Stage 3: Nha Trang – Buon Ma Tuot – Pleiku – Pham Duc – Danang (894km)
After a few days of exploring Nha Trang with all of its creature comforts, I packed my life onto my bike and set off at first light. I headed inland again, weaving through a tapestry of agriculture in the lowlands by the coast, beginning the gradual climb into the range of mountains that forms the spine of Vietnam. After half a day of solid riding my path cut the Ho Chi Minh Highway. This is the road that I had come to Vietnam to travel, and it would be my home for the next 800km. Its course roughly follows the Ho Chi Minh Trail – the famous supply chain of the Vietnam war, by which the north sustained its troops in the south in the Vietnam War.
Disappointingly, my first day along this road was uninspiring. Nothing remains of the original forests that carpeted these areas. The land was long ago cleared for plantation crops, and for several hours I followed a dirty, four-laned motorway through semi-industrial areas with the ugly scars of fresh development lining the road sides. But as I headed further north, with Buon Ma Thuot well behind me, the roads narrowed and became quieter, the provincial hub towns got smaller, and the agriculture and industry began to give way to trees. Part way between Pleiku and Pham Duc the forest began in earnest. Triple canopy jungle towered over one side of the road, while the other fell away down a sheer slope to the mighty rivers that drain the mountains of their afternoon downpours. Every valley view has a muddy river at the base, the thick green carpet of forest, and row upon row of blue mountains fading into the distance. For hours at a time I was alone with the trees, the river and the road. It’s an isolated and primal place, where a string of elephants or a pride of jungle cats would not seem unlikely.

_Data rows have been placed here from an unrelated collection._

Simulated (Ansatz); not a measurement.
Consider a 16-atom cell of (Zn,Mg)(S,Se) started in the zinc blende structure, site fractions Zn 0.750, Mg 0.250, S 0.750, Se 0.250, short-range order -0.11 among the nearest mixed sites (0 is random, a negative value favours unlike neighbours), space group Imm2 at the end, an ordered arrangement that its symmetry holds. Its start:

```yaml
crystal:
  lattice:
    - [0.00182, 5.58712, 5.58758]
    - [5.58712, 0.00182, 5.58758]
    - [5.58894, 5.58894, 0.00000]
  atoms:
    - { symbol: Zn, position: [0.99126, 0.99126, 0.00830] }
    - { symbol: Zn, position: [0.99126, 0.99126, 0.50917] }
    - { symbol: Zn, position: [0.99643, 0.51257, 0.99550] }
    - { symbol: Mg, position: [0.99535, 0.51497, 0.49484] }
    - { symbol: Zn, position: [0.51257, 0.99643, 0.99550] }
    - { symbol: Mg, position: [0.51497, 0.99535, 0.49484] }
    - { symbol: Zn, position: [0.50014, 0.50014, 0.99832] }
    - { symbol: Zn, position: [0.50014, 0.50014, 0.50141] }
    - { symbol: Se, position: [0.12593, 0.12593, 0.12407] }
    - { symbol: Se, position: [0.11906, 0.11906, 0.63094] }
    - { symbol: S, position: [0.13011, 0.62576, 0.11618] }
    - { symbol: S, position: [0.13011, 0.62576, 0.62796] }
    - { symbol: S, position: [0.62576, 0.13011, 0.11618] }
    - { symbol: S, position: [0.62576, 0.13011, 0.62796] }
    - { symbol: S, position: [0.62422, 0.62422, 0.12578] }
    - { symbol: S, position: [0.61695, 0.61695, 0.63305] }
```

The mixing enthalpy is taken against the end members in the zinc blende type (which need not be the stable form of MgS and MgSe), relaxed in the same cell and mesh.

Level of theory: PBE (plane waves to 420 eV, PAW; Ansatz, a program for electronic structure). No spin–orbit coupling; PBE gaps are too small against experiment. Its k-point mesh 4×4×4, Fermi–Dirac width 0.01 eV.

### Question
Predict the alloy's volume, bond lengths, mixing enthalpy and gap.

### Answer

Scattered along the road are small towns and smaller villages, where people still adopt a subsistence farming lifestyle. Although my routine began with a 5.30am start, the towns were a hive of activity well before this time. By the time I got moving, old women would be well on their way to the village markets, stooped and slow under the weight of a cane basket full of root vegetables. Old men would be busy on the forest’s edge, tying down a mountainous morning’s load of firewood to an ancient relic of a motorbike. The younger folk would be trudging out to work the fields or forest, all shouldering arms of shovels and hoes and machetes. Every turn in the road carried the risk of confronting a herd of cattle or goats ruminating on the tarmac. I stopped to take a picture of a mob of water buffalo, dripping mud, strolling past school-yard gates, driven by a man and a boy with bamboo sticks. Riding along this road gave me a glimpse of the provincial heart of Vietnam. But still, the locals considered me to be the stranger sight.
Although they stare at me as though I had been beamed in from another planet, they were friendly and welcoming, quick to smile and often to laugh. At every opportunity they would strike up incomprehensible conversations just to hear the words of my strange language, or my own clumsy efforts at theirs. Children would line the roads on their ways to or from school, reaching out with skinny, white-uniformed arms for a high-velocity, high-five; the impact almost spinning them on their axis as they hooted in delight.
Reminders of the impact of war are everywhere along this stretch. War cemeteries are easy to spot in almost every small town. Row upon row of precisely aligned marble column headstones often marked only with a simple yellow star and the words ‘Liet Si’ – unknown martyr. Dented, rusting tanks and heavy artillery flank flagpoles draped with the country’s blood-red flag. Enormous, Soviet-style granite monuments proclaim the people’s freedom and independence, and remind them how they earned it. Similarly, there are many bronze or marble statues of Ho Chi Minh, the man who guided them there. Loudspeakers crackle to life well before dawn, blaring anthemic music and pro-communist slogans from every government building, encouraging the population to be up and about their labours. As an outsider, it’s impossible to ignore the fact that the Vietnam has been besieged by war, and its people have been dragged to hell and back. But even when the government propaganda is filtered away, there exists an undeniable nationalistic pride. The tiny, faded red flags flying from the thatch-roofed village huts, or those stitched onto children’s schoolbags, say as much.
After four full days of isolation, working my way through the central highlands, I left the Ho Chi Minh road and headed back towards the coast. Hoi An was on the radar.